Wilpons should re-think Reyes
You are Jose Reyes, the major leagues' hottest hitter but, more importantly, the issuer of the most pronounced Take That in recent Mets' history.
You have gone berserk in the wake of your owner’s comments challenging you to find Carl Crawford money as a free agent. You are 14-for-27 (.519) since Fred Wilpon foolishly decided to play chicken via The New Yorker magazine.
Only a personal setback has slowed you — the unfortunate death of your grandmother, which has forced a return to the Dominican Republic. Your mind will understandably be elsewhere during the bereavement leave in the next 3-7 days, but the Mets remain laser-focused on you — a blessing and dilemma both.

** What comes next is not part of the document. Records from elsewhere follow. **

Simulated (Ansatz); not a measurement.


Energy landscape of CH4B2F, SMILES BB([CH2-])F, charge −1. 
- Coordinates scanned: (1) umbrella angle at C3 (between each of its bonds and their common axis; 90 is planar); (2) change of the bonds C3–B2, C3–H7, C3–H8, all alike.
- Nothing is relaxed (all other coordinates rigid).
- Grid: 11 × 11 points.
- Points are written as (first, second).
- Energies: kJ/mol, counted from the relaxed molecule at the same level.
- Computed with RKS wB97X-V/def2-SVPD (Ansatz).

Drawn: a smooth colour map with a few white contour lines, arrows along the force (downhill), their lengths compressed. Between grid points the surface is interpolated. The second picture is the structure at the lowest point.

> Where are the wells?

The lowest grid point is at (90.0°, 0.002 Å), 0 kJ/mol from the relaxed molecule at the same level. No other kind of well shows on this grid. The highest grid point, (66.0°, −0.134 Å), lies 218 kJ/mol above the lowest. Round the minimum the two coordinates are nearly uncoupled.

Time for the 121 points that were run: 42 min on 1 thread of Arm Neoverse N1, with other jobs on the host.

What, exactly, are they going to do, now that their bluff has essentially been called? Industry peers believe GM Sandy Alderson is almost certain to trade Reyes, but until recently, it was likely the Mets would wait until July. The calculus has changed rapidly, however, as Reyes' hot streak has forced the club's hand.
Either they move Reyes now, with his trade value is at its highest, or they open negotiations on a long-term contract. Mets fans universally prefer Door No. 2, as Reyes has surpassed even David Wright as the most popular player in Flushing. Signing Reyes — or at least trying — would signal to the public that the Wilpon family has ambitious plans for 2012 and beyond.
That may not be possible, however. It depends on what the Wilpons intend to do with the $200 million they're getting from new minority owner David Einhorn, who now has a 33 percent stake in the team. Further complicating matters is the Madoff bankruptcy; if court trustee Irving Picard prevails in his $1 billion suit, or even comes close to that amount in a settlement, the Wilpons' reign will end promptly.
It's clear Einhorn and the Wilpon family, although technically partners, are betting against each other with Reyes as one of the pawns. The 42-year-old hedge fund mogul is essentially loaning the Mets $200 million over a three-year period, during which time they believe they can turn the franchise around and disentangle themselves of the Madoff scandal. The Wilpons can keep Einhorn as a silent, minority owner by returning his $200 million, although it'll cost them 16 percent of their stake.
Einhorn, on the other hand, has the option to up his stake to 60 percent after three years — or, according to sources, has the right of first refusal if the Wilpons decide to sell the team outright. Einhorn is counting on Picard prevailing; he’s parking his $200 at Citi Field on the belief that Fred and Jeff and brother-in-law Saul Katz are playing a losing hand in the Madoff suit.
What's this all mean for Reyes? He's staying blissfully away from the legal tug of war, although it seems less likely the Wilpons will pay him $100 million than Einhorn.
Why? Because the Wilpons are trying to stretch out their cash as long as possible — $100 million of Einhorn's money is going toward bank debts and repaying the $25 million loan from Major League Baseball. That leaves half for operating costs, including player salaries. By all accounts, the Mets will be reducing payroll in 2012 by some $40 million.
Reyes says he wants to stay in New York, but he'd better hope Einhorn prevails sooner than later. One major league executive says, "given all that's going on (with the Mets), I'd say the best Mets fans can hope for is Sandy holding onto Reyes for the rest of the season and settling for the draft picks (after Reyes signs with another team as a free agent). It would be a goodwill gesture, but that's about it."
If so, the Mets' public should enjoy its last moments with this dynamic player; before leaving New York on Monday, Reyes was leading the National League in hits, doubles, triples and stolen bases. He hadn’t struck out in 11 games, addressing the very flaw opposing scouts swore would be a career-long issue: plate discipline.
Reyes is swinging at only 41.7 percent of the pitches he sees, down three percentage points from a year ago, while increasing his contact ratio to a career-best 88.7 percent. When he goes after pitches in the strike zone, Reyes is connecting more than ever before — 94.9 percent of the time.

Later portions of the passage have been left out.